Depth issue

@stepan-a. This remind me of something. I take a look

@stepan-a I believe now that this issue is related to another change that occurred when we separated the temporary terms between the computation of the residuals and the computation of derivatives as various order. I don't remember who did it and how the issue of the commit is called.

Do you mean https://github.com/DynareTeam/dynare/commit/127637ffd672fdd8143ee13f2a38234e597d94d3

Thanks @JohannesPfeifer. That is the one. I think @houtanb did it before @stepan-a merged it in master. I will contact @houtanb to see how to handle it

@houtanb Here is a short example. Let's call it mod1.mod:

var x y;
varexo e;

model;
y = (1/x(+1))*(1/x(+2))*(1/x(+3));
x = exp(e);
end;

steady_state_model;
y = 1;
x = 1;
end;

steady;

stoch_simul(order=1,irf=0);

Look at the temporary term at the start of Jacobian computation in mod1_static.m. If this expression used temporary terms for common terms, it would solve the depth problem when there are lots of terms in the original equation. Note: it would be more efficient to write the equation with a single ratio and the products at the denominator, but we need Dynare to support this less efficient writing as well.

NB: This bug does not exist in 127637ff rather it was introduced in 6e514b7d, and seems to belong to the static model, as the dynamic model is the same between master and 127637ff. That said, the CMR model referenced above broke in unstable before 127637ff for a reference to logncdf which is not found. I will keep on looking for the source of the bug.

It seemed as though the bug came from substituteStaticAuxiliaryDefinition() but I could not immediately find the fault in the logic.

That said, removing the call to this function results in a _static.m file that contains the correct temporary variables. As we are substituting out the auxiliary variables in the static function, we don't need the associated auxiliary equations (after we change the Matlab code). In a conversation with @MichelJuillard we decided to remove the aux equations, pushing the change to the static_aux_vars branch so he can take a look when he has the time and work on the Matlab changes if he thinks this is the correct way to go.

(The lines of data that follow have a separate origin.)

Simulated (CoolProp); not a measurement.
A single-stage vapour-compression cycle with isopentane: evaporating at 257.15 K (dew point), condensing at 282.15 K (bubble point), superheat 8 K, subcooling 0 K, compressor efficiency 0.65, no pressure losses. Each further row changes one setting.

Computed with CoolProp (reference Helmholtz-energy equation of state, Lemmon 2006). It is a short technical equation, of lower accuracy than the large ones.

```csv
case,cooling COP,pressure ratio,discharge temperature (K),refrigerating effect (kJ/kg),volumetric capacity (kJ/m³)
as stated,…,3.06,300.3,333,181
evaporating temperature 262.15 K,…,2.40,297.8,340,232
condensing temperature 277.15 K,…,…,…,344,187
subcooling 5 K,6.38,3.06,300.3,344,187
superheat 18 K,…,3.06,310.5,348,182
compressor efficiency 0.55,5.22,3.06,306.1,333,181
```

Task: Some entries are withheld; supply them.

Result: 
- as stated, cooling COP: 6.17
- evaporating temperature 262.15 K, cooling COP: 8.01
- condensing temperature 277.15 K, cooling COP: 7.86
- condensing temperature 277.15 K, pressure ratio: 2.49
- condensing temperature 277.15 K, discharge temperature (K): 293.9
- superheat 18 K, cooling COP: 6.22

Actually, this is a problem with the temporary variables. I will work on this.

This does not appear to be fixed. With the latest unstable (dynare-2016-07-24-win, untouched) and the CMR files downloaded from https://www.aeaweb.org/articles?id=10.1257/aer.104.1.27 if I run dynare cmr in the table2 subdir, I get the error:

Error: File: cmr_static.m Line: 1292 Column: 598
Nesting of {, [, and ( cannot exceed a depth of 32.

as reported above.

I have looked into this a bit more. The problem was indeed introduced with the changes of #1133 (closed), starting with 5199638b. Before this, the temporary term output was analogous to what was produced by the previous version of temporary terms.

@MichelJuillard do you want to take care of this or would you like me to look into the auxiliary variable changes?

@houtanb I will look at it unless you know exactly what needs to be changed

@MichelJuillard I don't. I would need to familiarize myself with the changes that were made. I offered in case you were short of time.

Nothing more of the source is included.